Daniel Hannan makes an interesting case: that the Eurosceptic vote in Britain is fractured thanks to the competition between the Conservative Party and UKIP.
I do think much of what he says is wrong however. UKIP is not about 'Euroscepticism'. Euroscepticism really is a failed Tory doctrine that consists of mild bashing of the EU and talking about reform for decades as the thing moves towards federalism unabashed. Tory government after Tory government (Thatcher - Major - Cameron) has talked tough on the EU but effectively done what the project required of them.
That's the past. UKIP's rise shows that people want something else. They want out of the EU. No compromise. It is for this reason that I see the front bench of the Tory Party (which has banned any anti-EU politicians while consisting of Euro enthusiasts like Ken Clarke) having very little in common with the likes of Nigel Farage, or indeed Daniel Hannan himself.
The anti-EU movement is splintered, but I would argue that the splinter comes from Tory MPs and MEPs like Hannan refusing to join the Party whose manifesto matches their own beliefs. I mean honestly, Phillip Davies, Phillip Hollobone and the like have about as much business standing on a Tory manifesto as I do. It doesn't make sense.

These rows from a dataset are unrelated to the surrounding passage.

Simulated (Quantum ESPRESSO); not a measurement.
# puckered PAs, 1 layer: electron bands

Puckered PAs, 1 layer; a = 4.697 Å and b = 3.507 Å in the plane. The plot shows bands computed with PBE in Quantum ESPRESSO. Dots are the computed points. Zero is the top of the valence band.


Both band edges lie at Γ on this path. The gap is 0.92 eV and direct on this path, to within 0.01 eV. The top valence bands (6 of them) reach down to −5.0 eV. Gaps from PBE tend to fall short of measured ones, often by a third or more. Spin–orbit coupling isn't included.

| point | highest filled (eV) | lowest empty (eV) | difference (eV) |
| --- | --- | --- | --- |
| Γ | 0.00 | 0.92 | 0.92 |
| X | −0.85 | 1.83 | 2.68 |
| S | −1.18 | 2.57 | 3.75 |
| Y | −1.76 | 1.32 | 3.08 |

So yes, lets unite all anti-EU, anti-open door immigration, pro-flat tax, pro-selective education people. But that unification should surely come under the Party whose manifesto already includes all of these things The Cameroons have taken over the Tory Party and drained it of conservatism just as Tony Blair destroyed any remnants of socialism within New Labour. Those who think the Conservatives will become a viable Eurosceptic Party in the future need to ask themselves if they are being realistic or simply wishful.